Beyond being a prototypical American actress, Katharine Hepburn became the prototypical modern American woman.
Born of progressive New England parents, she parlayed Yankee flintiness, determination, and independence into one of the most successful stage and film careers ever - a career that unusually stretched over more than six decades. In doing so, she became the cultural model of the ambitious, smart, and savvy career woman now familiar from coast to coast.
Her politically active parents raised her to think for herself - her mother marched for women's voting rights and both parents campaigned for civil rights and birth control.
Miss Hepburn gained her fame, not because she was beautiful as Hollywood counts beauty, but because she showed that an intelligent, athletic, and independent woman could be as appealing as - if not more than - a blonde bombshell. She was a real person using her real name. She never had a press agent and often refused to cooperate with studio publicists, angering the movie moguls.

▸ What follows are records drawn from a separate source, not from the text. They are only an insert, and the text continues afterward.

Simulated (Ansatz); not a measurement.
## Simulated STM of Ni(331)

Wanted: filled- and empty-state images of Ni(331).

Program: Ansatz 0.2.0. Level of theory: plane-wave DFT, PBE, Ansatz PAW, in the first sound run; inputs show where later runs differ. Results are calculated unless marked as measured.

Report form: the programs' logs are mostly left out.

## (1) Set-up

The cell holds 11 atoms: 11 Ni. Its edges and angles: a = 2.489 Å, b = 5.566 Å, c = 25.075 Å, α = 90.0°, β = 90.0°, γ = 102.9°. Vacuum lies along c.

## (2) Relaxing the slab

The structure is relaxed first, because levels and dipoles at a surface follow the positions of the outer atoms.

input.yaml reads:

As much as anyone ever has, Hepburn did it her way. When the owner of a chain of theaters labeled her "box-office poison" and her career tanked in the late 1930s, she returned to the New York stage. Foreshadowing today's actor-producers, she bought the stage and movie rights to "The Philadelphia Story," which brought her an Oscar nomination and helped relaunch her in films. She pioneered women's fashion, wearing pants and mannish shirts in an age when few women did, and preferred life in New York and her beloved Old Saybrook, Conn., to the glitz of Beverly Hills.
She blamed her career ambitions for the failure of her short marriage. In divorce also she trod a path many American women have followed. But she later put her career on hold to care for the love of her life, actor Spencer Tracy, during his final illness.
In the cultural history of 20th- century America, she will loom especially large.